Sheryl Lee Ralph was nominated for Best Performance by an Actress in a Supporting Role at the 2023 Golden Globe Awards for her work in Abbott Elementary. Later, she even took the stage at the 2023 Super Bowl to perform the Black National Anthem, “Lift Every Voice and Sing.” At the time, she told Hollywood Life how she prepared for the major moment. “I will be on mental rest, vocal rest, all of that in preparation for my two and a half minutes in front of two and a half million people!” Sheryl said in 2023.
For those who don’t know, Abbot Elementary is a comedy television series based on the experiences at a poorly funded predominantly Black school in Philadelphia. Although the show is fictional, Sheryl Lee Ralph is connected to Philly in real life: Her husband, Vincent J. Hughes, was born in Philadelphia and has been a Democratic member of the Pennsylvania State Senate since 1996.
The highly-anticipated Season 3 of the series is set to premiere on February 7, 2024, and will feature Sheryl as the beloved Barbara Howard once more! Ahead of the premiere, read on to learn more about Sheryl and her Philly native husband, plus her previous marriage.
Sheryl Lee Ralph and Vincent J. Hughes
Sheryl Lee Ralph and Vincent J. Hughes, both 67, met via a mutual friend and immediately hit it off. One of the earliest memories in their relationship that Sheryl has shared with the world is the time when Vincent gifted her a light blue box with a white ribbon wrapped around it. Inside was a Pennsylvania Almanac. “Inside of it he had written: ‘So you will know more about all the things I truly love,’” Sheryl recalled to the Philadelphia Inquirer. “I was so fascinated that this man wanted me to know right off the get-go that, ‘I am all about my state, and I love my city,’” she gushed.

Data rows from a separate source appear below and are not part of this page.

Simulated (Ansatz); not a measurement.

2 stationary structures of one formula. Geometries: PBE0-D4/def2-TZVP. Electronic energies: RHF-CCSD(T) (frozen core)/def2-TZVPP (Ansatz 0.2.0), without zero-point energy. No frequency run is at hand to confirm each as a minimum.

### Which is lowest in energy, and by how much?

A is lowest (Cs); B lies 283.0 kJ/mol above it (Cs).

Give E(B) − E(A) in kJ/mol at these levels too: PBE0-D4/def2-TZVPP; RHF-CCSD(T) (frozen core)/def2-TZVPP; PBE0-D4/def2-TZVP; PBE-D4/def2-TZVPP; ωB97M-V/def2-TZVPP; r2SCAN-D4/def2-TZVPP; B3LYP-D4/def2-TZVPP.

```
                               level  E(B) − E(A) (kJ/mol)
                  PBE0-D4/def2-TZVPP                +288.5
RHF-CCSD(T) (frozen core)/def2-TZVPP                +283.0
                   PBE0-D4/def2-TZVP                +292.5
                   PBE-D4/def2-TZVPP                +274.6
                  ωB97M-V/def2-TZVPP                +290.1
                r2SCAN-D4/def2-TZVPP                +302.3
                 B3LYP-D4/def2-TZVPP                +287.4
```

The pair walked down the aisle in 2005 at the First African Methodist Episcopal Church in Los Angeles. Sheryl went all-out for her special day, wearing a silk Tadashi gown with Swarovski-crystal-covered straps, per PEOPLE. She finished her regal look with a $16,000 Mikimoto tiara decorated with pearls and diamonds.
When asked about their secret to success in a 2020 interview with Essence, they said communication and devotion to their mission is key. “You’ve got to be able to laugh together and really, really communicate with each other. Bad communication will mess everything up,” Sheryl explained.
“We believe in each other’s mission and each other’s work, and we’re both very focused on our children and our family,” Vincent added. “I think that really is the foundation. I like what Sheryl’s about. Even when we don’t want to communicate with each other, we do. We pray for the strength to always turn toward each other when we have differences. People have a tendency to turn away. It has worked for us; I can tell you that.”
Sheryl Lee Ralph and Eric Maurice
Sheryl was married to French entrepreneur Eric Maurice between 1990 and 2001. They welcomed their son, Etienne Maurice, two years into their marriage and their daughter, Ivy-Victoria Maurice, in 1995. Little is known about their marriage or why they divorced, but Sheryl hinted that it was not a smooth separation while speaking to Dr. Drew on CNN in 2012. “You go to court … and people play games. They shift things here, they shift things there. Then they wanna talk about your residency. Then they say you lie about the money, then you give them tax returns. It’s like, ‘What do you want?’” the actress vented. She also said there were times she wanted to curse Eric out.
The former Moesha star also said she hated that her children had to be kids of divorced parents. “Your family is crushed,” she said. “I know your kids get hurt … I love my children.” She concluded, “Divorce is like ripping the skin off of your own body … and your children.”
With each of their divorces in mind, Sheryl and Vincent agreed to attend relationship counseling together to ensure they blended their families appropriately. “It was because we’ve both been married and divorced before and we had children to think of,” Vincent told Essence.
Sheryl agreed. “We knew the pain, but we knew we loved and respected each other immensely. We hadn’t even talked about marriage, but we knew we wanted to go to relationship counseling. If you’re honest in your session, you’re leaving everything wide open,” she said. “It was a way to really reveal ourselves to one another with guidance. It was extremely helpful. I would encourage counseling whether you have a blended family or not.”